In yesterday’s post, I cited an animal rights activist who said, referring to apes, “they are just like us.”
I thought that was about as extreme as you could get. But then I watched Richard Dawkins in the video below. He takes the argument one step further. “Human beings are not just like great apes” he says. “They are great apes.”
C.S. Lewis made a good argument in one of his essays (I forget which) for the fact that a theistic worldview is necessary in order to make a consistent and logical case against animal cruelty. Within an atheistic worldview, it is hard to say how the cruel action of a human is ultimately wrong any more than the cruel action of a guerrilla or tiger is objectively evil. (I develop this further in my review of The God Delusion and in my review of The Moral Landscape.) Thus, while an atheist can advocate kindness to animals, he does not have consistent grounds for doing so.
This point comes out clearly in the video above, when Dawkins admits that he can only justify being nice to animals by an appeal to emotion. Dawkins explains that when he is wearing his scientist hat, there is no reason why cruelty cannot be justified, and to do that he has to put on his human hat and appeal to what he feels.
This is significant since it illustrates a point made again and again by Francis Schaeffer, namely that all non-theistic worldviews have to introduce some kind of dualism in order to account for meaning and significance. Richard Dawkins is no exception.
It is probable that if the video was taken today Dawkins might adopt a different position, since his views about ethics have modulated after reading Sam Harris’ book The Moral Landscape, which I explain about in my review of Harris’ book.

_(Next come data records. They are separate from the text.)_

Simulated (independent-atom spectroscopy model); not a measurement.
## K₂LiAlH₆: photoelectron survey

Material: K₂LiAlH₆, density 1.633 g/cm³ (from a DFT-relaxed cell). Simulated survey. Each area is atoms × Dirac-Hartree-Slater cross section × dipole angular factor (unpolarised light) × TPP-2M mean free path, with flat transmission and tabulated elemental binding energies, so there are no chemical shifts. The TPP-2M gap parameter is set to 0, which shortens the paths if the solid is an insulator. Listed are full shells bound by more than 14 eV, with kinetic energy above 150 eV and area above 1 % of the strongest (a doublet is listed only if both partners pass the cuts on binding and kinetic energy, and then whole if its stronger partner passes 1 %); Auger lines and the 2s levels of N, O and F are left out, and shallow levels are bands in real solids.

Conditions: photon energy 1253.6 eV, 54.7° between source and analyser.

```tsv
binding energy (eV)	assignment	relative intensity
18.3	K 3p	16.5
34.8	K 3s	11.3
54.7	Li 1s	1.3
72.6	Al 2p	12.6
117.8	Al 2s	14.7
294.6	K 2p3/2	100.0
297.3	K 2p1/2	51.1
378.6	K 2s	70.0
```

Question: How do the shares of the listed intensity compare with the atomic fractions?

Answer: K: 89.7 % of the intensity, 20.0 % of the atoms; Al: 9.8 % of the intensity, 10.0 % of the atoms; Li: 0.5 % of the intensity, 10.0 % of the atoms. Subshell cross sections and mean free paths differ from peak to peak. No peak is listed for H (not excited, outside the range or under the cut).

Getting back to the video. In addition to arguing that human beings ARE apes, Dawkins suggests that a key issue of our age is speciesism. In the past, he points out, people had to realize that racism was wrong, leading to equality between the races; people also had to learn that sexism was wrong, leading to equality between the sexes. Now, the great issue we are facing is to realize that speciesism is wrong. Once our society has overcome the speciesist impulse, there will be equality between humans and their animal relatives.
Yesterday I posted about the Human Zoo Project. Today I want to tell you about another project that is related to the same philosophy: the Great Ape Project.
Pioneered by animal rights activist Peter Singer, the project consists in “an international organization of primatologists, anthropologists, ethicists, and other experts who advocate a United Nations Declaration of the Rights of Great Apes that would confer basic legal rights on non-human great apes: chimpanzees, bonobos, gorillas, and orangutans.” (From the Wikipedia article about it)
Legal rights for apes? Actually, that’s only the beginning. In the book The Great Ape Project that Peter Singer edited with philosopher Paola Cavalieri, the authors address the division placed between humans and great apes, and discuss the ramifications of conferring personhood onto great apes.
That’s right: personhood.
The concern that apes are persons has found quite a resonance throughout the worldwide community, as evidence by The Great Ape Personhood Movement which exists, according to Wikipedia, in order “to create legal recognition of bonobos, common chimpanzees, gorillas, and orangutans (the non-human great apes) as bona fide persons.”
The project describes itself as wanting to create a “moral community of equals” among human beings, gorillas, chimpanzees, orangutans, and bonoboos, and in their mission statement they condemn the use of these animals in circuses as “a kind of slavery.”
Now don’t get me wrong. I am passionately against cruelty to animals apart from in cases where such cruelty has the potential to save human lives (as is the case with some industrial experimentation concerning the effects of certain products). In fact, I would argue that my theistic worldview gives me more grounds for asserting the necessity of being kind to animals than the materialist worldview of someone like Singer. But that is a different subject. What interests me right now is the idea that anything less than conferring personhood on apes is a form of ‘speciesism’ and animal abuse.
This isn’t just a bunch of wacky nut cases from Yale and eco-nuts from California who are calling for this ‘moral community of equals’ between humans and gorillas. In 2007 the Parliament of a Spanish province passed legislation granting personhood to great apes. Thomas Rose’s CBS News report about the legislation defended the practice with a curious bit of logic that, quite frankly, is difficult to answer:
Consider that under most international law corporations are recognized as legal persons and are granted many of the same rights humans enjoy, the right to sue, to vote and to freedom of speech.
What enables an inanimate object like a corporation to enjoy personhood is a nicety called a legal fiction.
A legal fiction is something assumed in law to be fact, irrespective of the truth or accuracy of that assumption. Corporate personhood is recognized the world over, so why not ape personhood?
More than 2,000 years after Aristotle declared that Mother Nature had made all animals for the sake of humankind, that assumption might soon be stood on its head.
I’m not sure of the tenuous link from corporate personhood to ape personhood, but it’s hard to deny that this logic is intriguing. But what interests me (and what II may one sometime write about in an article for Salvo magazine) is what this reveals to us about ourselves and how it relates to human exceptionalism. If I ever do write an article for the magazine about this, I will dwell on the utter inconsistency of a someone like Professor Singer who can think that infanticide is sometimes justified yet whose Project condemns using apes in circuses. For the time being, however, the basic problem has been summed up very succinctly on the mission statement for the Great Ape Project. I quote word for word: “To sum it up, they are just like us.”